March 20, 2011
Movie Review: Bal
Andrew Schenker / Slant Magazine
Semih Kaplanoglu's Bal walks a fine line between affecting, character-based drama and long-take academicism, nearly always coming down on the side of the former thanks to the film's close alignment with the viewpoint of its preteen protagonist, Yusuf (Bora Atlas). The third part—and first chronologically—in a trilogy detailing the life of this central character, Bal establishes the boy's close relationship with his beekeeper father, his isolation at school due to a debilitating stutter, and a carefully sketched milieu of mountainous, rural Turkey through a series of unhurried fixed-take shots whose reliance on natural light often renders scenes taken in the family's dimly lit house in a striking chiaroscuro.
In one such setup, Kaplanoglu frames father and son in long shot through a doorway that opens a pocket of light into the surrounding darkness. His dad the only person he feels comfortable enough to speak to without stuttering, Yusuf starts to relate a dream to his old man. His father explains that dreams are not to be told out loud and insists the boy whisper its contents in his ear. As the boy obliges, his words become inaudible to the viewer, as if Kaplanoglu holds the sacredness of dreams as dear as the father and wouldn't dare of violating their secrecy, and Yusuf's father puts his son's shoes on for him as he listens. In such scenes, the stillness of the framing and the hush of the soundtrack—otherwise conspicuously filled with sounds of rain falling, forks clattering on plates or tea boiling—provides the perfect frame for these stolen moments of father-son tenderness.
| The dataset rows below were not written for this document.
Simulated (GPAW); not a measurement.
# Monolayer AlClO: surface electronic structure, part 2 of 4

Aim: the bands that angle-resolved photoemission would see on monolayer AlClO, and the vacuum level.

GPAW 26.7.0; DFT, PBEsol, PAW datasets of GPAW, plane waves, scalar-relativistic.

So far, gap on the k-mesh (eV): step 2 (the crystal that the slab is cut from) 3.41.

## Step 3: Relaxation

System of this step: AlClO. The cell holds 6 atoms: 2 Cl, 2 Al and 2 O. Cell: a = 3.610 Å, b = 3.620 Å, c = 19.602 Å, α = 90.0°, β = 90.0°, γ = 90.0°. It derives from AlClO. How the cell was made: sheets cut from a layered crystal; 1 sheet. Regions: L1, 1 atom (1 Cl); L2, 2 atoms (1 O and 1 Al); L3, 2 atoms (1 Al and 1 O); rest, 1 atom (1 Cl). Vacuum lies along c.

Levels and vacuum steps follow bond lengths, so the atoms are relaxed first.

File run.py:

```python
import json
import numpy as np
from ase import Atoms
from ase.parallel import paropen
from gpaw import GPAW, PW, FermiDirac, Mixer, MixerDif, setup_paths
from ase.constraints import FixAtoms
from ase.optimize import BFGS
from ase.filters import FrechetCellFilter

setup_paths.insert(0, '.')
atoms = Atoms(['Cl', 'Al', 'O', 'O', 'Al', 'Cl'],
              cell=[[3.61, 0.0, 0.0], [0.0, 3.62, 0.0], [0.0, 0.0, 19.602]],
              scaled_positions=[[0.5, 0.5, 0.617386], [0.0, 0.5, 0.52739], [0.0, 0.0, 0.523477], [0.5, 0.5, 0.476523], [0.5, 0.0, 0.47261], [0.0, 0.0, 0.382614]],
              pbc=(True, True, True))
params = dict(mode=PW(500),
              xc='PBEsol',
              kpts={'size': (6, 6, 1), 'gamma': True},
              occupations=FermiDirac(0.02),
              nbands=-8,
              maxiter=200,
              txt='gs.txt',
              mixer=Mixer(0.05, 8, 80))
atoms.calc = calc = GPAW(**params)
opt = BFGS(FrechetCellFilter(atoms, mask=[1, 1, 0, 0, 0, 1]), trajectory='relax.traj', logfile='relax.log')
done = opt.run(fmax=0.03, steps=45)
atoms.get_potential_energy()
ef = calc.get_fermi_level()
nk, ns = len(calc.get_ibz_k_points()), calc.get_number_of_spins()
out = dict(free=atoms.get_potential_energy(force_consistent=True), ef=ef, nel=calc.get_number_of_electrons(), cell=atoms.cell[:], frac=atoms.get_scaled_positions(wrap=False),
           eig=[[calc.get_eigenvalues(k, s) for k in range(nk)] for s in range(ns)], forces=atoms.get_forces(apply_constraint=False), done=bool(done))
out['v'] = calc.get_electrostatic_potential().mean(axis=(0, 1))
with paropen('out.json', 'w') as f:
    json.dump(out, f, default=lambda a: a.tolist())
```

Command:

There are many more such purposeful shots in Bal, from sequences detailing the process of extracting honey from the comb (Yusuf sneaking a tiny taste of the sweet stuff adds the perfect touch) to the classroom sequences, several of which are shot through the distorting perspective of a glass holding the ribbons the teacher gives out for excellent classroom performance, and which the boy holds little chance of winning because of his stutter. But after the father heads off on an extended journey to look for new honeycombs, the film sets itself some rather severe problems, mostly because Yusuf won't talk to anyone besides his old man, including his mother. As the days go on and no word comes from the beekeeper, Kaplanoglu makes the boy's disquiet palpable through a perfectly lensed nocturnal scene when the kid arises from bed to watch the nighttime rain.
But mostly these sequences, while never less than strikingly photographed, lack the confidence of the film's first half. In one scene that's completely lovely, but whose beauty is of an almost academic irrelevance, the boy stares at the moon reflected in a pail of water, shaking up the image by stirring the liquid, then watching the moon reform in the pail. Fortunately, such useless beauty proves the exception in Bal. (Or perhaps unfortunately, for is there any such thing as "useless" or, for that matter, "useful" beauty?) Either way, by the time of the film's haunting conclusion, Kaplanoglu has decisively regained command of his work, his visually inspired set pieces no longer blowing helter-skelter in the wind, but firmly realigned with his lead character's sense of irrevocable despair.